Businesses of all types use financial ratios to grasp an idea of financial performance during a specific period or in comparison to previous periods. Although there are numerous financial ratios to choose from, not all apply to nonprofit organizations. Nonprofit organizations either wholly or partly generate revenue from donations, government contracts and government grants. Therefore, financial ratios used to measure their performance should focus specifically on these revenue sources. Examples of financial ratios for nonprofit organizations are reliance on sources of income, benefit expense rate, fund-raising efficiency and current ratio.
Reliance on Sources of Income
Nonprofit organizations receive significant portions of their income from one or several major sources. When this happens, the organization may be dependent on such sources to survive. The reliance on sources of income ratio reflects an organization’s financial position if a major source of income decreases or stops and is calculated by dividing the largest source of income by the total income. For example, if ABC Company generated $1 million in revenue in 2010 and sales to DEF Incorporated represented $255,000 of the income received, the reliance of sources of income would be 0.255 ($255,000/$1,000,000). This means ABC would lose more than 25 percent of its annual revenue if income from DEF Incorporated is eliminated.
Benefit Expense Rate
The benefit expense rate reflects employee benefits in proportion to employee salaries and wages and is determined by dividing company-paid benefits (insurance and fringe benefits) divided by total salaries and wages. If ABC Company paid $376,000 in salaries in 2010 and $170,000 of that amount was for health insurance, vacation time and various other benefits, the benefit expense rate would be 0.45. Consequently, 45 percent of the salaries and wages are allocated to employee benefits ($170,000 / $376,000).

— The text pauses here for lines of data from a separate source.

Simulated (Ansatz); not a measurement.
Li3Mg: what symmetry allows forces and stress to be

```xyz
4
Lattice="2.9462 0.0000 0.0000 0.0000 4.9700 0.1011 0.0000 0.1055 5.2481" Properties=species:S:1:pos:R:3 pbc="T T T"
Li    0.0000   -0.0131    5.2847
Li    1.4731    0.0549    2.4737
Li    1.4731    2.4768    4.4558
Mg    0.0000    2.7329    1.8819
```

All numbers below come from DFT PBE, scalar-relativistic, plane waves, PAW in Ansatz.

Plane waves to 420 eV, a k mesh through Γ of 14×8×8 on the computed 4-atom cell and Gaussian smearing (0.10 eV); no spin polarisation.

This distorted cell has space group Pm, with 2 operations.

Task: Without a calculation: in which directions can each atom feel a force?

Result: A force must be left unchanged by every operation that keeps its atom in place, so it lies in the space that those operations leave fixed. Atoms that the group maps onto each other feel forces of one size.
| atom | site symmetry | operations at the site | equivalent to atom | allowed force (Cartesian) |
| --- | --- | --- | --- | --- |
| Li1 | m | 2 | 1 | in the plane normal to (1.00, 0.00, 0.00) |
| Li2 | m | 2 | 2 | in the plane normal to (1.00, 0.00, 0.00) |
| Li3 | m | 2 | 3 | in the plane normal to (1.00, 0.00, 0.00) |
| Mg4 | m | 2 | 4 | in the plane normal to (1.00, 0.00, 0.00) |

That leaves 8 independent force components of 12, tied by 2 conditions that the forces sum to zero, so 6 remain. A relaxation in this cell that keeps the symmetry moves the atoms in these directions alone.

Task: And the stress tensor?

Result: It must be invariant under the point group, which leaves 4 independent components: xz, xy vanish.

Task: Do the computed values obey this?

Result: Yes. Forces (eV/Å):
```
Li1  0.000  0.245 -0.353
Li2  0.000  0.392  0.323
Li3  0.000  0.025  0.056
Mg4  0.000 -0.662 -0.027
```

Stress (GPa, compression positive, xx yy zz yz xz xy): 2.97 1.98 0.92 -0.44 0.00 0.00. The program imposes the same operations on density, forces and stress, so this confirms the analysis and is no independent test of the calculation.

Nonprofit organizations such as the American Heart Association and March for Dimes receive portions of their revenue through fund-raising activities. The fund-raising efficiency ratio is a reflection of an organization's return on the amount spent on fund-raising expenses. Contribution income divided by fund-raising expenses yields the fund-raising efficiency. For example, if ABC Company receives $345,000 in contributed income and spent $250,000 on fund-raising expenses, its fund-raising efficiency ratio is 1.38 ($345,000/$250,000). A fund-raising efficiency of 1.38 means ABC receives $1.38 for every dollar invested in fund-raising expenses.
The current ratio reflects an organization’s ability to pay off short-term debt. Current ratios are the result of current assets divided by current liabilities. For example, if ABC Company has current assets of $335,500 and current liabilities of $275,000, its current ratio is 1.22 ($335,000/$275,000). Thus, the company has $1.22 in current assets for every dollar in current liabilities. Creditors prefer that companies have a current ratio of at least 1, which is an indication of their ability to liquidate all current assets to pay off all current liabilities
Financial ratios are indicators of organizations’ ability to manage assets and survive in various economic environments. However, the significance of financial ratios depends on the industry and previous years’ performance.